Spring rains have filled lakes and ended the recent drought but have not squelched water worries in North Texas as we head into summer.
FOX 4’s Paul Adrian investigates why the state and homeowners in North Texas fear a shortage of future water supplies.
“You just don’t have city water out here,” said Lance Norman, who lives right on the Tarrant/Parker County border.
After 18 years, Norman’s water well went dry last summer.
“Within a couple of days I went from having water to pumping mud,” Norman told FOX 4.
The same thing happened to Parker County resident, Steve Bales.
“Initially I noticed with the water sprinkler. The water just kind of quit coming out of the hose,” Bales explained to FOX 4.

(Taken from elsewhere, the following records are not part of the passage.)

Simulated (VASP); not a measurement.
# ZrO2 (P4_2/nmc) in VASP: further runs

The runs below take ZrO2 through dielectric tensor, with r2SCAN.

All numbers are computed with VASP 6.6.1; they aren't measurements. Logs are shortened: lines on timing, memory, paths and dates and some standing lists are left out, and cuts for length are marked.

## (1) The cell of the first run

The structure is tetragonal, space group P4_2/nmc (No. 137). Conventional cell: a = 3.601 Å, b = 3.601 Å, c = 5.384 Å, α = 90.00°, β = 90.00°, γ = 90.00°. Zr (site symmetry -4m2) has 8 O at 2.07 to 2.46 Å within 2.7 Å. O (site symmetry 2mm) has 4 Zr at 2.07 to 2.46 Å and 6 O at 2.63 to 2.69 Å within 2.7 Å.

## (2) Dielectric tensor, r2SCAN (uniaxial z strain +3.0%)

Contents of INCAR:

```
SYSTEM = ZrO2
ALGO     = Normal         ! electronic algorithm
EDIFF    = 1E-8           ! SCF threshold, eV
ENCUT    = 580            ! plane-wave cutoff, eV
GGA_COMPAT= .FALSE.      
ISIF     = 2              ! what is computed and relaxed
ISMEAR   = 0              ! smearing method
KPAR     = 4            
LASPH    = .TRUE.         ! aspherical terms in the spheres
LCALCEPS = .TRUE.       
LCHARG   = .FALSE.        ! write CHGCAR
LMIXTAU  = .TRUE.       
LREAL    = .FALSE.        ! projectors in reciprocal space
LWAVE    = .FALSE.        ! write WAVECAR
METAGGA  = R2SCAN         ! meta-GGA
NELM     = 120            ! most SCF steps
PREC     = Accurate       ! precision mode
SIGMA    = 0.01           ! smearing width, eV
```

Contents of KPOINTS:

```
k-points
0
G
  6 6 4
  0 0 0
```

Tom Haydon also lives in Parker County. Haydon says he encountered the same problems with his water well last spring.
“It cost me $3,000.00 for the well and then $1,500.00 more to get it dropped 80 feet,” Haydon told FOX 4.
“It just makes me mad.”
Norman, Bales, and Haydon all had to spend thousands of dollars to drill deeper water wells at their rural homes west of Fort Worth. While they cannot prove why their wells went dry, they point to one huge water user, the natural gas industry.
“They’re given carte-blanche,” said Wise County Resident, Tracy Smith.
“They can do whatever they want. They can use as much as they want,” Smith told FOX 4.
Natural gas drilling companies rely on a process known as “fracking,” which involves pumping thousands of gallons per minute down newly drilled gas wells to break-up the Barnett Shale rock and allows for the flow of natural gas back up the well.
FOX 4 spoke with Steve Campbell of Chesapeake Energy about the process.
“You’re probably looking at 50 – 70,000 barrels, per well…which is a little over three million gallons,” Campbell explained to FOX 4. And that 50,000 to 70,000 barrels of water per well is just to get gas production started. Campbell says it’s not so much.
“The oil and gas industries combined will use less than one percent of the water consumption in the Fort Worth vicinity,” Campbell told FOX 4’s Paul Adrian.
The Texas Water Development Board agrees that if you combine the water used in 20 counties in North Texas including Dallas and Tarrant Counties from all water sources, it is true to say "less than one percent" is used by the gas drilling industry. But the water usage story changes when you look at individual, rural counties where private water wells are going dry.
According to the state, in 2005 one out of every twenty five gallons of water used in Parker County went to natural gas production. But by 2010, if demand stays high, the state predicts the industry will use one out of every three gallons of Parker County’s water, which largely comes from groundwater sources.
"There’s no other source of water so, that’s part of the problem,” said Tom Haydon.
“I think the drilling activity has certainly hurt the water situation.”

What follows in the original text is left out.